Agency’s CEO Twalib Mbarak on Wednesday in an interview on Citizen TV said that its investigation however revealed there was an attempt to breach procurement laws but no money was lost in the process.

“We have concluded the KEMSA case and we have established that it was an attempt to do some shoddy work and it came to the attention of the public and EACC on time,” he said.

According to Mbarak, its findings found that some procurement procedures were not followed and that there was a plan to award a tender using shortcuts and not the procurement process.

He, however, said they have since made some administrative recommendations to Kemsa as a remedy to deter similar happenings in the future.

Health Cabinet Secretary Susan Nakhumicha suspended CEO Terry Ramadhan alongside other staff members serving within the Ministry of Health, National Malaria Programme and Kemsa on May 15.

Those suspended were Martin Wamwea, Lenson Kariuki, Pauline Duya, Livingstone Njuguna, and Charles Kariuki Chege who were serving under the MoH National Malaria programme.

Mbarak added that the Kemsa board has the power not to reinstate the suspended officials based on its recommendations.

President William Ruto also suspended former Public Health and Professional Standards principal secretary Josephine Mburu.

The CS appointed Andrew Mutava Mulwa as the acting CEO.

The suspension of the officials came after the Global Fund canceled Kemsa’s procurement process, which appeared to favour a bidder who did not meet the mandatory requirements.

Kemsa had picked two firms as qualified to be awarded the tender before Global Fund terminated the process citing irregularities.

A total of 17 firms submitted their bids for the tenders for the supply of treated mosquito nets made of both polyethylene and polyester.

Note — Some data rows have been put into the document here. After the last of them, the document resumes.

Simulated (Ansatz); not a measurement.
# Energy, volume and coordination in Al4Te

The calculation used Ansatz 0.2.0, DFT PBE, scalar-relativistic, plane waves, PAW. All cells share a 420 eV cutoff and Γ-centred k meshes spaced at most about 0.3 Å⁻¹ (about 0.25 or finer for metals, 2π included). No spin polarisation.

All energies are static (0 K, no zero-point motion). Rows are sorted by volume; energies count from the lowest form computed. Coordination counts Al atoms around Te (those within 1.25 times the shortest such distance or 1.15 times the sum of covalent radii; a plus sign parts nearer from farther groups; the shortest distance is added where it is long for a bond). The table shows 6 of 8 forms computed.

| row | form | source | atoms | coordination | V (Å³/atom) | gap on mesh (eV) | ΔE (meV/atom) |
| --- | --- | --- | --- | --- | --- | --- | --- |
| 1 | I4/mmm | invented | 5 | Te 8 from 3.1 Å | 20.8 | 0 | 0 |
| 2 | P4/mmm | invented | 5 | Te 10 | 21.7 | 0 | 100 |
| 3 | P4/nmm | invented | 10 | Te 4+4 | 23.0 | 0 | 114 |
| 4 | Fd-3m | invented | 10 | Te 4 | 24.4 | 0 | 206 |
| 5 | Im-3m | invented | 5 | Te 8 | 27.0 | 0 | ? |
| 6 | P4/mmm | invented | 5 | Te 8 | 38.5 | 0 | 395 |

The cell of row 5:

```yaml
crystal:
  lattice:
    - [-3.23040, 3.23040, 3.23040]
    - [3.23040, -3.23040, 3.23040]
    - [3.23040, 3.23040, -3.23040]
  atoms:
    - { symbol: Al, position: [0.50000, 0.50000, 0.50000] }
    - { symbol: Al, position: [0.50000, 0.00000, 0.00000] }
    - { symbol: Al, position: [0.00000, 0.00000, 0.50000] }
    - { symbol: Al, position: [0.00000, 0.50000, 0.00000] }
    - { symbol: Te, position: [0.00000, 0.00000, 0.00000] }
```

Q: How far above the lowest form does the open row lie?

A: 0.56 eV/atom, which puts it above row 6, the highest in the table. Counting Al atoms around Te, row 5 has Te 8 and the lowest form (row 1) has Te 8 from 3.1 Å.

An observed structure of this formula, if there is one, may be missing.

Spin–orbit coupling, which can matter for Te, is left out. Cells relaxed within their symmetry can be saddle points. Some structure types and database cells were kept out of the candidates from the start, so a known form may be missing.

The Global Fund records show that the tender evaluation excluded the only company, China’s Tianjin Yorkool, that met all the required conditions under both Kenyan and Global Fund procurement laws and guidelines.

The tender was in respect of the 12,616,883 Long-lasting insecticidal nets (LLINs) which were to be distributed in 22 counties.

The nets were to be distributed from November this year to July next year as part of the mass malaria campaign.